By: Mark Russel
Like a lot of young people, I used to be a big fan of animation. Of course, back in the 1970s and '80s in North America, Disney and Warner Bros. dominated the Saturday morning dial, but even then, I realized that a lot of my favorite animated programs were coming out of Asia. I did not know much about those shows, but I could tell they were very different than Western programs that were so much more common.
Cut to the 1990s, and when I finally made it to South Korea, I was pretty psyched to realize how much of my favorite animation, new and old, Western and Japanese, was actually being made there. In fact, at its peak in the mid-1990s, Korea accounted for nearly 50 percent of the world's animation, including "The Simpsons", "Star Wars: The Clone Wars", and "Spongebob Squarepants". Companies like Nelson Shin's Akom worked on animated films like "The Transformers" (the 1986 cartoon, not the Michael Bay explosion fest) and the "My Little Pony" movie.
Korean animators were some of the busiest on the planet back then, however they were mostly subcontracting for other countries, not making their own, original content. Even back in the 1990s, though, animators knew Korea could not remain only in the subcontracting game. Korea was growing richer quickly, and so were labor costs. Meanwhile, the competition from developing countries was growing. Clearly, Korea's days as a subcontractor were numbered.
Fortunately, the Korean government also realized how important a strong animation sector could be (thanks in part of the 1994 report that said over 95 percent of content exports were then in animation). It helped started the Seoul International Cartoon & Animation Festival in 1995, and provided more support for struggling animation upstarts. And so early on, there push was on to make Korea the creator of original content.
The first attempts to move into original content were mixed at best. Movies like Lee Seong-gang's "My Beautiful Girl, Mari" (2002) won praise all over the world and the Grand Prize at the 2003 Annecy International Animated Film Festival, but did poorly at the box office in Korea (although the film did so surprisingly well on DVD). "Wonderful Days" (2003) excited people with their cutting-edge mix of 2D and 3D effects, but the story was just not strong enough, and the film flopped.

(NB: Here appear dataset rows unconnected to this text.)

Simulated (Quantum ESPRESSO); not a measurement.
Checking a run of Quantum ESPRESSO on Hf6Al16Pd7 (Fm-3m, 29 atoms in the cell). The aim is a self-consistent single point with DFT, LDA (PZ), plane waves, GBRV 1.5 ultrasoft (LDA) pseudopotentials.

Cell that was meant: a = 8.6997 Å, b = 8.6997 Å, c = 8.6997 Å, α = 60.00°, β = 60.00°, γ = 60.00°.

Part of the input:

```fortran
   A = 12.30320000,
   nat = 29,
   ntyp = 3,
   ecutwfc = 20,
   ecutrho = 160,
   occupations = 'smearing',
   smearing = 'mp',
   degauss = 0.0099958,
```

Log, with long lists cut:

Gradually, however, the animation biz found its legs, figuring out the secrets to strong storytelling and original style. The first big successes were in television, especially with programs geared toward younger viewers (Koreans have always valued educational programming and children's content).
In 1994, there was just one university animation program, but today there are many, and scores of private institutes teaching animation. As this new generation of talent grew up, nurtured by the successes Korea has having in movies, music, and the other arts, they began to produce 3D and other types of animation for the new age.
Today, Korean animation is a $300 million market at home, with $80 million coming from exports. Dozens of animation Korean companies are producing TV series and other content that is popular all over the world, both on their own and in partnership with international companies. "Pororo the Little Penguin", begun in Korea in 2002, soon took off overseas. "Jang Geum's Dream" was a 2006 series that followed up on the hugely popular live-action TV series "Jewel in the Palace" (aka "Dae Jang Geum"). "Mug Travel" was both a TV series and a movie release.
Redrover's 3D series "Bolts and Blip" in particular has done well, making it onto TV around the world, with another program, "The Nut Job" on its way. "Bolts and Blip - Movie" will be released as a feature film.
Korean animators are also an important part of the top Western animation companies, such as Yeon In-kyung and Chung Gwang-jo, who worked on Dreamworks Animation's "Megamind". Joh sung-yeon is a prominent animator over at Pixar.
After years of struggle, the Korean animation industry has grown into a major player and creative force in the world. There is still much to be learned, but Korea has a special niche, and will certainly continue to grow and shine.